Saint Josemaria
Quotations from Saint Josemaria

Marriage

Tags: Children, Marriage, Vocation, family
St Josemaria would often say: "When I think of Christian homes, I like to imagine them as being full of the light and joy that was found in the home of the Holy Family." We offer some texts to meditate on marital love.

It is a peace that comes from knowing that our Father God loves us, and that we are made one with Christ. It results from being under the protection of the Virgin, our Lady, and assisted by St Joseph. This is the great light that illuminates our lives. In the midst of difficulties and of our own personal failings, it encourages us to keep up our effort. Every christian home should be a place of peace and serenity. In spite of the small frustrations of daily life, an atmosphere of profound and sincere affection should reign there together with a deep-rooted calm, which is the result of authentic faith that is put into practice.
Christ is Passing By, 22

The purpose of marriage is to help married people sanctify themselves and others. For this reason they receive a special grace in the sacrament which Jesus Christ instituted. Those who are called to the married state will, with the grace of God, find within their state everything they need to be holy, to identify themselves each day more with Jesus Christ, and to lead those with whom they live to God.
Conversations, 91

A Great Sacrament
Their pure and noble love is a sacred thing. As a priest, I bless it with all my heart. Christian tradition has often seen in Christ's presence at the wedding feast at Cana a proof of the value God places on marriage. "Our Saviour went to the wedding feast," writes St Cyril of Alexandria, "to make holy the origins of human life."
Christ is Passing By, 24

Fusion of souls and bodies
Marriage is a sacrament that makes one flesh of two bodies. Theology expresses this fact in a striking way when it teaches us that the matter of the sacrament is the bodies of husband and wife. Our Lord sanctifies and blesses the mutual love of husband and wife. He foresees, not only a union of souls, but a union of bodies as well. No Christian, whether or not he is called to the married state, has a right to underestimate the value of marriage.
Christ is Passing By, 24

Forming a home
Christian couples should be aware that they are called to sanctity themselves and to sanctify others, that they are called to be apostles and that their first apostolate is in the home. They should understand that founding a family, educating their children, and exercising a Christian influence in society, are supernatural tasks. The effectiveness and the success of their life — their happiness — depends to a great extent on their awareness of their specific mission.
Conversations, 91
With a family in Caracas, February, 1975
With a family in Caracas, February, 1975

Cooperating with God
It is important for married people to acquire a clear sense of the dignity of their vocation. They must know that they have been called by God not only to human love but also to a divine love, through their human love. It is important for them to realize that they have been chosen from all eternity to cooperate with the creative power of God by having and then bringing up children. Our Lord asks them to make their home and their entire family life a testimony of all the Christian virtues.
Conversations, 93

The task of faithfulness
A trial marriage? How little anyone who uses the term knows about love! Love is a much surer, more real, more human reality. It cannot be treated as a commercial product that is tested and then accepted or rejected on the basis of whim, comfort and interest.

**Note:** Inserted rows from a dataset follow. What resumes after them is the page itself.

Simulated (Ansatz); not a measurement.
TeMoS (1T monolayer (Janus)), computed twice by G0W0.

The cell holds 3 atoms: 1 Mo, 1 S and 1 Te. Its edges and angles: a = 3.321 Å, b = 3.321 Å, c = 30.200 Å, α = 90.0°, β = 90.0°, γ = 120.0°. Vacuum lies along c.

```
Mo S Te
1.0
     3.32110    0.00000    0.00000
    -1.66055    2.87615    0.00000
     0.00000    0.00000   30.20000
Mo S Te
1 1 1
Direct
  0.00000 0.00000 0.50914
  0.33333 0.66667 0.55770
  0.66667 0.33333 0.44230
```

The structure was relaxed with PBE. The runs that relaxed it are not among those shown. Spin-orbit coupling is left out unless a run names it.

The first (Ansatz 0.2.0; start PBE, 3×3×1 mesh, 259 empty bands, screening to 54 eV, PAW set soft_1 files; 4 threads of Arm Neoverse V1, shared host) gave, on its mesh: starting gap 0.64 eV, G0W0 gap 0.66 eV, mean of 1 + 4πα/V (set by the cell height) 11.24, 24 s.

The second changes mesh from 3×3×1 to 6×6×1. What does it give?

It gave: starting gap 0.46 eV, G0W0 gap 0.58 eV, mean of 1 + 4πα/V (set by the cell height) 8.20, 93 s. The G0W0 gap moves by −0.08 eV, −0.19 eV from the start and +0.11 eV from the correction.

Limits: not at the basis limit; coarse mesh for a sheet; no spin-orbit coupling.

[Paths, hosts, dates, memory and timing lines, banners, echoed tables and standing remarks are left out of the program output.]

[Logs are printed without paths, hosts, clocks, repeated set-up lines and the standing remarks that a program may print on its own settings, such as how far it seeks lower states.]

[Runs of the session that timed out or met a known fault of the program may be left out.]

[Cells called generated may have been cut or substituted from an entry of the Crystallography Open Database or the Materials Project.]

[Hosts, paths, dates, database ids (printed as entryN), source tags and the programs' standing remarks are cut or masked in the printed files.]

This lack of moral standards is so pitiful that it does not even seem necessary to condemn people who think or act in this way. They condemn themselves to the barrenness, the sadness, the desolate loneliness they will suffer within a very few years. I never stop praying for them, loving them with all my heart and trying to make them understand that the way back to Christ is always open. They can be saints, upright Christians, if they make an effort. They will lack neither the necessary grace nor our Lord's pardon. Only then will they really understand love — divine Love and also noble human love. And only then will they experience peace, happiness and fruitfulness.
Conversations, 105

Renewing love day after day
I think it is in fact an important question and therefore the possible solutions are also important even though they may seem very obvious. If a marriage is to preserve its initial charm and beauty, both husband and wife should try to renew their love day after day, and that is done through sacrifice, with smiles and also with ingenuity.
Conversations, 107

Success in marriage takes time and effort
That is why I am not afraid to say that women are responsible for eighty per cent of the infidelities of their husbands because they do not know how to win them each day and take loving and considerate care of them. A married woman's attention should be centered on her husband and children as a married man's attention should be centered on his wife and children. Much time and effort is required to succeed in this, and anything which militates against it is bad and should not be tolerated.
Conversations, 107

Virtues in married life
Couples have the grace of the married state — the grace they receive in the Sacrament of Marriage — which enables them to live all the human and Christian virtues in their married life: understanding, good humor, patience, forgiveness, refinement and consideration in their mutual relations. The important thing is not to give up the effort, not to give in to nerves, pride or personal fads or obsessions. In order to achieve this, husbands and wives must grow in interior life and learn from the Holy Family to live with refinement, for supernatural and at the same time human reasons, the virtues of a Christian home. I repeat again that the grace of God will not be lacking.
Conversations, 108

Pride, the greatest enemy
Avoid pride. It is the greatest enemy of your married life. In your little quarrels, neither of you is right. Whoever is the calmer should say a word or two to ward off bad temper for a while. Then, later on, when you are alone with each other, go ahead and argue it out — soon afterwards you will make peace anyway.
Christ is Passing By, 26

Mutual self-giving
To love is to cherish one thought, to live for the person loved, not to belong to oneself, happily and freely with one's heart and soul to be subjected to another will ... and at the same time to one's own.
Furrow, 797

The heart’s secrets
When someone has a very small heart, it seems as if he keeps his desires in a narrow, neglected drawer.
Furrow, 802

Someone has compared the heart to a windmill, moved by the wind of love and passion.
Indeed, that windmill can grind wheat, barley or dried dung. It is up to us.